Upon failure to pay within time, interest shall be paid
Hon’ble A.M. Sapre and Navin Sinha, JJ., have held that in the light of such factual undisputed scenario emerging in the case, the appellant is held entitled to claim refund of earnest money of Rs. 1,00,000/- from the respondents. One cannot dispute the legal position that once the bargain to sale/purchase of any land fails, the unsuccessful buyer becomes entitled in law to claim refund of earnest money form the seller under section 22 of the Indian Specific relief Act. Similarly, the appellant is also, in turn, liable to restore the possession of the suit land pursuant to the impugned judgment/decree suffered by him and which we have upheld.
It is for these reason and with a view to do complete justice between the parties, we invoke our power under Article 142 of the Constitution and, accordingly, direct the respondents to refund a sum of Rs. 1,00,000/- to the appellant within 3 months from today. Faliure to refund Rs 1,00,000/- to the appelants within 3 months will carry interest at the rate of 6% p.a. on the said sum till payment.
Revanasiddayya v. Gangama, 2018 (181) AIC 11 SC.
Charges toward security services payable by auction purchaser
After the order of the Recovery Officer, respondent No. 1 filed MA No. 35 of 2009 before DRT seeking payment of charges for security services from the auction purchasers as directed by DRT in its order dated 24.07.2008 which clearly indicates that the first respondent had accepted the said order of DRT and also acted upon it.
Hon’ble Kurian Jospeph and R. Banumathi, JJ., have held that the High Court mainly seems to have proceeded with the matter as if it is a regular appeal arising out of the award passed by the MSMEDF Council and commenting upon the conduct of the Bank in not seriously pursuing the matter in challenging the award. The High Court did not consider the earlier proceedings before DRT, DRAT and before the High Court except merely referring to certain proceedings before DRT and DRAT. The High Court did not consider various orders passed by DRT and DRAT and the conduct of the parties who have been vigorously pursuing the matter before DRT, Recovery Officer and DRAT. The High Court also did not keep in view that the parties were bound by the earlier orders passed by DRT and Recovery Officer which clearly held that charges towards security services are payable only by the auction purchasers. The impugned order passed by the High Court thus suffers from serious infirmity and is liable to be set aside.

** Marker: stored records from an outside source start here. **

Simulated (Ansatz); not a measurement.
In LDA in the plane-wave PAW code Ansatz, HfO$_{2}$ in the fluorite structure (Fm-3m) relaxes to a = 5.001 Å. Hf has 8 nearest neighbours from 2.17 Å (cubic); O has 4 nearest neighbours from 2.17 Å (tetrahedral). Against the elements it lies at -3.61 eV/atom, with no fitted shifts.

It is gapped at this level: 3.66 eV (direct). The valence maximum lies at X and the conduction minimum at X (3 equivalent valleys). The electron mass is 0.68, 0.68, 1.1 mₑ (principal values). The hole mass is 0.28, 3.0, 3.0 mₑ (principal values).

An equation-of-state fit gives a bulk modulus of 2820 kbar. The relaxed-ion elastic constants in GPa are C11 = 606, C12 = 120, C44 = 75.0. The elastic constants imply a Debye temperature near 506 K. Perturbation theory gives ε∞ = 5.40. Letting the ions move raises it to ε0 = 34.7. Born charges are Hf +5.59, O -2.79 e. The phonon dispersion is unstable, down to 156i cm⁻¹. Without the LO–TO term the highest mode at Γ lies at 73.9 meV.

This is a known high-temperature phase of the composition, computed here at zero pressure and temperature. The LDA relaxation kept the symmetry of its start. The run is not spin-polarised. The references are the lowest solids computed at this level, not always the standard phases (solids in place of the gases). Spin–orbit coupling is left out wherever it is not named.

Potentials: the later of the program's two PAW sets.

Bank of India v. Yadav Consultancy Services (P) Ltd, 2018 (181) AIC 14 SC.
There can be no adverse possession among family members
The defendants (appellants) and the plaintiff (respondent) are the members of one family. They are first cousins from their father’s side. The family owned ancestral properties which included the suit land in question and other properties also.
The defendants filed their written statement. The defendants (appellants), in clear terms, admitted the relationship between the defendants (appellants) and the plaintiff (respondent) including their ancestors as alleged by the plaintiff in the plaint. The defendants also admitted the existence and factum of oral partition effected among the family members as alleged by the plaintiff. The defendants, however, set up one Release Deed executed by their grandfather in 1940 and claimed share in the suit land on that basis. They also relied on some mutation entries to claim share in the suit land and also set up a plea of adverse possession over the suit land and claimed that they have become the owner of the suit land by virtue of adverse possession on account of their long, Peaceful and continuous possession.
Hon’ble A.M. Sapre and Navin Sinha, JJ., have held that it is not in dispute that the defendants (appellants) admitted the relationship between the parties. It is also not in dispute, as was admitted by the defendants (appellants), that the parties through their ancestors had effected oral partition as far back in 1935 and that the defendants’ ancestors were also parties to such partition and the same was implemented in letter and spirit by allotting each of the members of the family their respective share and also by getting the names of owners in Revenue Records.
In our opinion, the stand taken by the defendants was wholly inconsistent. They first set up a plea of adverse possession but it was rightly held not proved. The defendants, however, did not challenge this finding in the second appeal, which became final. Even otherwise, the plea of adverse possession was wholly misconceived and untenable. It is a settled law that there can be no adverse possession among the members of one family for want of any animus among them over the land belonging to their family.
Naryegowda v. Ramagowda, 2018 (181) AIC 20 SC.
Transfer of interest in tenancy against agreement is not valid
After expiry of the original term of lease, landlord (Nazar Mohammad Zaidi) filed ejectment suit in SCC Suit No. 2 of 1981 for eviction of defendants/tenants inter alia on the pleas:- (i) that the period of lease has expired; the defendants/tenants have failed to get the fresh lease deed executed at the enhanced rent of Rs. 800/- per month; (ii) the defendants/tenants have put up construction of shops in the suit premises and let out the same to third party in violation of the terms of the rent agreement; and (iii) default in payment of rent and municipal tax by the defendants.
Hon’ble Kurian Joseph and R. Banumathi, JJ., have held that on those issues, the Courts below recorded findings that the rent agreement nowhere prohibited any of the tenants from transferring their interest in tenancy and therefore, here was no violation of any of the terms of the rent agreement. In noting so, the Trial Court lost sight of the fact that in the rent agreement, parties specifically incorporated Clause (9), permitting sub-letting by tenants. Had the parties agreed to create or transfer of interest in the tenancy in favour of third party, they would have added a specific term in that regard in the rent agreement. Though, sub-letting of the premises for commercial purpose was agreed to by the original parties, transfer of interest in tenancy leading to creation of third party interest in the suit property could not have been done in the absence of a specific term in the rent agreement. Thus, the respondents-tenants are liable to be evicted on the ground of violation of terms of rent agreement by transfer of interest in tenancy to respondent No. 3 — Mohd. Ilyas alias Chaman.
Smt. Syed Sughra Zaidi v. Laeeq Ahmed, 2018 (181) AIC 23 SC.